Inside a luxury resort in the California desert, the billionaire industrialist Charles Koch has a grim message for his network of conservative donors. Rather than embracing his vision of a free-market paradise, he said, "the tragedy is, in my view, that America is moving farther and farther away."

The group, led by Koch and his brother, David, has met twice a year for more than a decade to promote the Kochs' ideas about radically limiting the role of government. The millions spent by these wealthy donors have turned them into a force in American politics that sometimes rivals the power of a political party. The crowd gathered at Indian Wells on Jan. 30 was the biggest yet -- 500 wealthy Americans from all over the country - - and it plans to spend a record $500 million in the coming year.

But recent experience in the Republican presidential primary is serving as a reminder that even very large piles of money don't guarantee victory. Although the Koch brothers themselves haven't backed a particular candidate, nor has their network, issued an endorsement, many members have placed large bets on the race and now have little to show for them. A super- PAC supporting Scott Walker raised more than $20 million before his campaign collapsed last year; among the biggest donors was Diane Hendricks, a Wisconsin roofing billionaire and member of the Koch donor organization, which is known as Freedom Partners. Other members wrote seven-figure checks to super-PACs supporting Jeb Bush, Chris Christie, and John Kasich. The spending failed to propel any of these candidates atop the polls.

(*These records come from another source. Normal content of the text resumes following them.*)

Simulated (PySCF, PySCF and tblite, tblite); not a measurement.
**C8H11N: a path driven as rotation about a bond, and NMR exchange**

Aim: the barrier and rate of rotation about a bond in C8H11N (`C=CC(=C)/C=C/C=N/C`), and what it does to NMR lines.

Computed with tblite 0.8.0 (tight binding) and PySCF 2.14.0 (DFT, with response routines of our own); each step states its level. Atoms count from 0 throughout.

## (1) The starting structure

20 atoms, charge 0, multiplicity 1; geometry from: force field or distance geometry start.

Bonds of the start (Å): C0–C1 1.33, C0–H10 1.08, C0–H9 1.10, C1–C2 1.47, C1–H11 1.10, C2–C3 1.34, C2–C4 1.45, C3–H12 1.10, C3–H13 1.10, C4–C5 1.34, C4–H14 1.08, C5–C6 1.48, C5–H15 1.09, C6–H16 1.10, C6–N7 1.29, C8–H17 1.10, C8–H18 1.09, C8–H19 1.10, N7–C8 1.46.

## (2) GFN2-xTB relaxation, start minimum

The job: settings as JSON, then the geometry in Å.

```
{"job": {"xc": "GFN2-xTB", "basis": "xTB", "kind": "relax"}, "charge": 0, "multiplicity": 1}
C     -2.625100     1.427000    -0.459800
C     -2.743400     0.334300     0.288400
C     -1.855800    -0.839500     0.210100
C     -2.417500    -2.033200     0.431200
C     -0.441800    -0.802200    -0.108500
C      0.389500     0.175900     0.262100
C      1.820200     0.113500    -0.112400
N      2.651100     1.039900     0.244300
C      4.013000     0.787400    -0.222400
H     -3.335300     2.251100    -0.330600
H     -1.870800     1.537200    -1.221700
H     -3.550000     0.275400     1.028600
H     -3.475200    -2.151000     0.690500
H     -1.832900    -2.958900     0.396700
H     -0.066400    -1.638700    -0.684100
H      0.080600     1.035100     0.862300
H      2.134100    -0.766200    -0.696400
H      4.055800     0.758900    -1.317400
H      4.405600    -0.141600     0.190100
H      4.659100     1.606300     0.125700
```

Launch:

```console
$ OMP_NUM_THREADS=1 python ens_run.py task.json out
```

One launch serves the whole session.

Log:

Instead, the front-runner has been Donald Trump, whose campaign relies less on spending money than on dominating television news coverage. With his calls for mass deportation of undocumented immigrants and his spotty credentials as a fiscal conservative, Trump gets little support from Koch donors. He wasn't among the five candidates invited to speak at a Koch summit last year in Dana Point, California.

Marc Short, the president of Freedom Partners, said he was surprised at how ineffective the super-PAC spending has been, and his group has been trying to make sense of the Trump phenomenon. “Support for Trump is not philosophical. It's a frustration and even an understandable anger that people feel, that their representatives in Washington don't represent their interests anymore,” he said in an interview on the sidelines of the conference. “We agree with the frustration, but we just feel like that's the wrong prescription to solve the problem.”

The Kochs have supported libertarian-oriented causes for decades, often taking steps to keep their work and the identities of their fellow donors private. That's changing, and in Indian Wells, they allowed six news organizations to attend parts of the gathering, on the condition that reporters not approach donors or report on their presence without permission.

Officials said the group spent almost $400 million in 2015, part of a spending plan of $889 million between last year and this one.

Only about one-third of Freedom Partners' money tends to go to electoral politics, and the meetings cover a broad range of projects, from providing scholarships to fighting campus speech codes to building networks of conservative activists. The group is deeply involved in a push to reduce incarceration of nonviolent offenders, as well as an effort in Congress to abolish the Export-Import Bank.

With the Iowa caucuses today, no presidential candidates went to Indian Wells. Among the elected officials who were in attendance were U.S Representatives Jeb Hensarling, Ron DeSantis, and Tom McClintock; and Senator Ben Sasse of Nebraska.

After lunch on Jan. 31, Charles Koch spoke at length about his personal philosophy, which he says informs both how he runs the business, Koch Industries, and his political views. He envisions a society that maximizes personal freedom, with the government's role scaled back to a few areas, such as enforcing property rights and public safety. He says government cronyism creates a “two-tiered” society, dividing those with access to governmental power and those without.